Skip to content

Harmonization tools for multi-site neuroimaging analysis. Implemented as a python package. Harmonization of MRI, sMRI, dMRI, fMRI variables with support for NIFTI images. Complements the work in Neuroimage by Pomponio et al. (2019).

License

Notifications You must be signed in to change notification settings

TahniaN/neuroHarmonize

 
 

Repository files navigation

neuroHarmonize

Harmonization tools for multi-site neuroimaging analysis. Part of the work reported in our paper with data from the ISTAGING consoritum [1].

contact: raymond (dot) pomponio (at) outlook (dot) com

Overview

This package extends the functionality of the package developed by Nick Cullen [2], neuroCombat.

Cullen's package, neuroCombat, allows the user to perform a harmonization procedure using the ComBat [3] algorithm for correcting multi-site data.

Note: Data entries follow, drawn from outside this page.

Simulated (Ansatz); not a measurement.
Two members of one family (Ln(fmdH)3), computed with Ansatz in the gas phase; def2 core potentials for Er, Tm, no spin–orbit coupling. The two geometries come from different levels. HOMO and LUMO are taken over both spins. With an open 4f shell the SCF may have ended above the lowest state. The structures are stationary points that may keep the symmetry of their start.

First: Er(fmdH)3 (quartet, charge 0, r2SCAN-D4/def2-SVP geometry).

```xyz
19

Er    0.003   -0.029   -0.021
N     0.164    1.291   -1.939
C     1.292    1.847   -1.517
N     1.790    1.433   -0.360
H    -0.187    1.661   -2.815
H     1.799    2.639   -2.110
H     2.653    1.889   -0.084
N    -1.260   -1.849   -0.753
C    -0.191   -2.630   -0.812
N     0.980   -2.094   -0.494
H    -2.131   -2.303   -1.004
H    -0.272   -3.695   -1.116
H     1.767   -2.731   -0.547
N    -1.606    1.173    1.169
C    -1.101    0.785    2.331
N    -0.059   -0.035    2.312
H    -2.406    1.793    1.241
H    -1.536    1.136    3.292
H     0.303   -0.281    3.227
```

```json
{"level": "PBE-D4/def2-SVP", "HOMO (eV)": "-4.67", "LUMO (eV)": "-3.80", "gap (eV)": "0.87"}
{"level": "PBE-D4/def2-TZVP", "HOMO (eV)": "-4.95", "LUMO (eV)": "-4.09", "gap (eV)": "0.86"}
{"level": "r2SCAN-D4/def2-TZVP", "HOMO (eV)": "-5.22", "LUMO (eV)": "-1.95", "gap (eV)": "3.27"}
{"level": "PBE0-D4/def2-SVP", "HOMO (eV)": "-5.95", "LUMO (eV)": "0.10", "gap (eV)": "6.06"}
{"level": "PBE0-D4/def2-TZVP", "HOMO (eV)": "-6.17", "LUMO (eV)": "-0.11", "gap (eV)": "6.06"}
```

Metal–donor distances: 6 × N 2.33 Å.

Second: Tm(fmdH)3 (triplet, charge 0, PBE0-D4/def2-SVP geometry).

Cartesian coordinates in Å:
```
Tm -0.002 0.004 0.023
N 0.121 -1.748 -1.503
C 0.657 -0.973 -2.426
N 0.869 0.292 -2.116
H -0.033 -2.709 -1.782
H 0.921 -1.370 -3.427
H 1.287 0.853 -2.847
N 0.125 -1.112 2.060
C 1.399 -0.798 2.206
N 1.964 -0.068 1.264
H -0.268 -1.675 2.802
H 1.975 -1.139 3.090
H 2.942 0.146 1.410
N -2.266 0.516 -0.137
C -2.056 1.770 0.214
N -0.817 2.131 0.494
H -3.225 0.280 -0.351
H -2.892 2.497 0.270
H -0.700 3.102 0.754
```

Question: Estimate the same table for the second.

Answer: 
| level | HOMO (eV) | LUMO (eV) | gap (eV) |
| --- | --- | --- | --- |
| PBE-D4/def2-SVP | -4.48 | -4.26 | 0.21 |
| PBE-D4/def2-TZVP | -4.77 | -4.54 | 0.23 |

This package, neuroHarmonize, provides similar functionality, with additional features:

  1. Support for working with NIFTI images. Implemented with the nibabel package.
  2. Separate train/test datasets.
  3. Specify covariates with generic nonlinear effects. Implemented using Generalized Additive Models (GAMs) from the statsmodels package.
  4. Skip the empirical Bayes (EB) step of ComBat, if desired.

Installation

Latest version: 2.2.x (May 2022)

Requirements:

  • git >= 2.17.2
  • python >= 3.6.8

To make installation easier, neuroCombat is not a formal dependency for this package, but the source code is included to call neuroCombat functions.

Option 1: Install from PyPI (Stable Version)

>>> pip install neuroHarmonize

Option 2: Install from GitHub (Development Version)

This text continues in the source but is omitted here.